There’s a temporal issue as well. The permitting process, and therefore the construction process, is lengthy, meaning that investors will need to commit funds to a project well before knowing if a project will be approved. A secondary source of risk is the fact that brownfield projects are inherently more volatile than greenfield projects. Contaminated property comes with question marks that are hard to account for upfront, which can cause project costs to exceed estimates.

Despite challenges, an emerging consensus champions the benefits of brownfield development. A primary benefit is that there are a lot of them. The National Renewable Energy Laboratory (NREL) has identified 450,000 brownfield sites with renewable potential, many of which are near urban areas. These sites tend to be cheap and near sources of electricity demand. This makes the transmission question we discussed above less challenging. The real advantage, however, is that building renewable energy on brownfield sites is economically, environmentally, and politically efficient.

To see how, let’s imagine that our Connecticut solar developer now decides to build a 1MW solar panel on top of an old landfill right outside New Haven. Once the project reaches its commercial operation date and starts producing clean energy, we’ll have an asset that generates cash flows, taxes, jobs, and clean power where previously we had discarded trash. Recognizing this upside, many states with industrial histories, especially California, New York, and Massachusetts, are providing economic (tax breaks) and regulatory (permit expediting) incentives that make brownfield development more attractive.

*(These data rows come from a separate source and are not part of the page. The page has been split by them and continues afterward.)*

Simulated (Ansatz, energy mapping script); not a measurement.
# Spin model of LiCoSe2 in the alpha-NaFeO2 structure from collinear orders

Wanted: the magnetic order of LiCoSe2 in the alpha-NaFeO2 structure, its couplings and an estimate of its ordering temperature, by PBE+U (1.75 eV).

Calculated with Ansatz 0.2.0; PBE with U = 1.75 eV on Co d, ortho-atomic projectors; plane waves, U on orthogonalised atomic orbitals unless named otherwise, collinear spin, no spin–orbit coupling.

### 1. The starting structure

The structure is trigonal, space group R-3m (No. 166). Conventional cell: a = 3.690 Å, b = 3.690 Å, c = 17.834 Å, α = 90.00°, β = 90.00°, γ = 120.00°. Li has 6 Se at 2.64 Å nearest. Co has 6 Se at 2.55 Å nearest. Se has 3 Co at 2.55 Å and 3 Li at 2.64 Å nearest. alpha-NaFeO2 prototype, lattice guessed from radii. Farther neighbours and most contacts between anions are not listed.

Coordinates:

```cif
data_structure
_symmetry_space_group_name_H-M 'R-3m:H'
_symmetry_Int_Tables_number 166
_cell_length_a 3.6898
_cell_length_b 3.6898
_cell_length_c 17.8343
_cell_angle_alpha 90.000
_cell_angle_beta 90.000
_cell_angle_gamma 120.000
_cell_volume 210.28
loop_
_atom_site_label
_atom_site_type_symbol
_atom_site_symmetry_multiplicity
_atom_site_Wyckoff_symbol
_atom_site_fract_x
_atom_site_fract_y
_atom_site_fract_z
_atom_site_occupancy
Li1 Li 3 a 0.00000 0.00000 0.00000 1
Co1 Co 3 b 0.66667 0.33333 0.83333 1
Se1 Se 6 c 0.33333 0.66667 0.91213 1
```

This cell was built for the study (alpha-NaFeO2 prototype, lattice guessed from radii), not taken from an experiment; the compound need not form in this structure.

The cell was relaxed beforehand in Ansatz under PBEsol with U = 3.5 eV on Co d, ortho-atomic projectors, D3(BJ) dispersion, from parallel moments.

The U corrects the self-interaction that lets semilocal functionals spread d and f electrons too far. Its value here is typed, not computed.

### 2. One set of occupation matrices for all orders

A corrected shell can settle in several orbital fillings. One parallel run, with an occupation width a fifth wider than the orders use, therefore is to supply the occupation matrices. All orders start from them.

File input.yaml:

Brownfield development has another critical advantage. According to Pari Kasotia, a former director at Vote Solar, it can be used to rejuvenate underserved communities when done correctly. Remember that these sites do nothing or cause harm until someone develops them with purpose.  In the metropolitan New Haven example, it’s easy to imagine the solar project creating local jobs and generating additional tax revenues. In Kasotia’s view, it is particularly important to use these funds to support locally owned small business and training programs, efforts that emphasize the long-term health of the community. This means budgeting and setting metrics for hiring, student health, and other nonfinancial outcomes.

This sort of development on Chicago’s South Side is a major focus of Illinois’ heralded Climate and Equitable Jobs Act, passed in September 2021. It also received a recent endorsement from New Jersey’s Lieutenant Governor Sheila Oliver, who has directed state agencies to map potential brownfield remediation projects that can inject economic activity into struggling communities.

The name of the game is mutually beneficial cooperation. Reaching net-zero by 2050 requires installing a monumental amount of new wind, solar and storage capacity and repurposing an equally monumental amount of land. While some conflicts are inevitable, innovative solutions, from agrivoltaics to equity-oriented brownfield development, have brought significant progress to the table.